A book about gender and sexual violence in the borderland written by Bernadine Marie Hernández, an associate professor in the University of New Mexico Department of English, has earned three literary awards in the past month.
In her multi-genre book, “Border Bodies: Racialized Sexuality, Sexual Capital, and Violence in the Nineteenth-Century Borderlands,” author Hernández argues that the bodies of women of color were the linchpins of capitalist production in the United States-Mexico borderlands. Through newspapers and periodicals, letters, testimonios, court cases, short stories, and photographs from 1834 to 1912, Hernández spotlights lesser-known stories of women in the Southwest.
Border Bodies was recently selected as the 2024 Book of the Year by both the National Association of Chicana and Chicano Studies and the American Association of Hispanics in Higher Education. The book also earned Honorable Mention in the National Women's Studies Association’s 2023 Gloría Anzaldúa Book Award and has garnered positive reviews in Ms. Magazine, CHOICE, and Axios among other publications.
“I am very grateful, honored and humbled that the book has won three prestigious, national awards,” Hernández said. “I am grateful to the award committees for reading the book with care, reading the book with love, and really thinking about what the book means in the broader contemporary moment.”
Border Bodies begins with the West Mesa Murders in Albuquerque before tracing a historical, sexual history of the borderlands in the years preceding statehood. Hernández chose to begin the book with a contemporary example of sexual violence to illustrate the ways in which women of color, sex and capitalism remain intertwined.
Published in June 2022, the book unexpectedly coincided with the U.S. Supreme Court overturning of Roe v. Wade and was quickly taken up by audiences interested in the autonomy of women of color. After spending years researching and reconstructing the stories of oft-forgotten Mexicana, Nuevomexicana, Californiana, and Tejana women who played pivotal roles in the development of the West, Hernández viewed the SCOTUS decision as another day in a long history of reproductive justice being taken away from women.

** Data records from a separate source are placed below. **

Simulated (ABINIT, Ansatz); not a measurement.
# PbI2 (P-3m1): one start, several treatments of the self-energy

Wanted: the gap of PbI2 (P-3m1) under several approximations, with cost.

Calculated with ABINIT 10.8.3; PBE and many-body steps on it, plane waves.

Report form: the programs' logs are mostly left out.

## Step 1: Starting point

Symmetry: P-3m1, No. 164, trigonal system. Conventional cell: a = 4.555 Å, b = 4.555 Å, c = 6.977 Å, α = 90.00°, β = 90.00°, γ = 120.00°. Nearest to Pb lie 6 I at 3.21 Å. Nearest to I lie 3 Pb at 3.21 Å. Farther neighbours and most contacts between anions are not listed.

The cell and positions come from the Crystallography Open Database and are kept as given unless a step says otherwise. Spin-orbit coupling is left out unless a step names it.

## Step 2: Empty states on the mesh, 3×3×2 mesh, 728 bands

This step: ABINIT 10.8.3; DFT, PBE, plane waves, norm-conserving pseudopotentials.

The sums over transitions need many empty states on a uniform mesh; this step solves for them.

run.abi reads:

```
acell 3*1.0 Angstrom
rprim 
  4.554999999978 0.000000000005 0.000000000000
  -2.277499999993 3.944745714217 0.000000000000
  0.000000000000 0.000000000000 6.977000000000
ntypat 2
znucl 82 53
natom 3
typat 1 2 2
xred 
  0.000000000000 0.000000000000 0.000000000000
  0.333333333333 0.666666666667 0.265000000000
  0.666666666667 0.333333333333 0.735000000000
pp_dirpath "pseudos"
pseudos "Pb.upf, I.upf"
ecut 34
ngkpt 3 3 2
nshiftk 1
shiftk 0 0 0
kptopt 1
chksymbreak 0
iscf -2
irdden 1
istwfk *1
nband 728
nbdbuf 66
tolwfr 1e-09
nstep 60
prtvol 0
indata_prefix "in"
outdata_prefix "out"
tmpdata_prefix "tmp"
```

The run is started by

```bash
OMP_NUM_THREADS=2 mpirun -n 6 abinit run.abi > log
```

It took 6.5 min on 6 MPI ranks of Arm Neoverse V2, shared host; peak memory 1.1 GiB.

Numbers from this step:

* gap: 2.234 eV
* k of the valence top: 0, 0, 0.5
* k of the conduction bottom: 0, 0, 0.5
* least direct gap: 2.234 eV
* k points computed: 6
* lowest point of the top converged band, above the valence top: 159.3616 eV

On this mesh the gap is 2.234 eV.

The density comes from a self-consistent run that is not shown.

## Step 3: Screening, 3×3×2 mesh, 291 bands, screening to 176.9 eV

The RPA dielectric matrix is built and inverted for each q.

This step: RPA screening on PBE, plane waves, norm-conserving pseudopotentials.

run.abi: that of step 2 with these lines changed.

“It was really interesting because the book got taken up by a lot of podcasts and news outlets and I don't really do work on abortion studies, but because it was a book about the sexual history of the US-Mexico border, I learned a lot of people wanted to talk about the relationship between the economy, the overturning of Roe v. Wade and the autonomy of women of color on the border,” Hernández said.
Hernández authored the first two chapters of the book for her dissertation and continued the work in the years after through grants and post-doctoral fellowships at Stanford University and University of California-Los Angeles. She visited archives across the country to research the book, including the Bancroft Library archives at University of California- Berkeley and the Nettie Lee Benson Latin American Collection Rare Books and Manuscripts archive at University of Texas-Austin.
The book was published by the University of North Carolina Press and can be purchased as a hardcover, softcover or e-book online.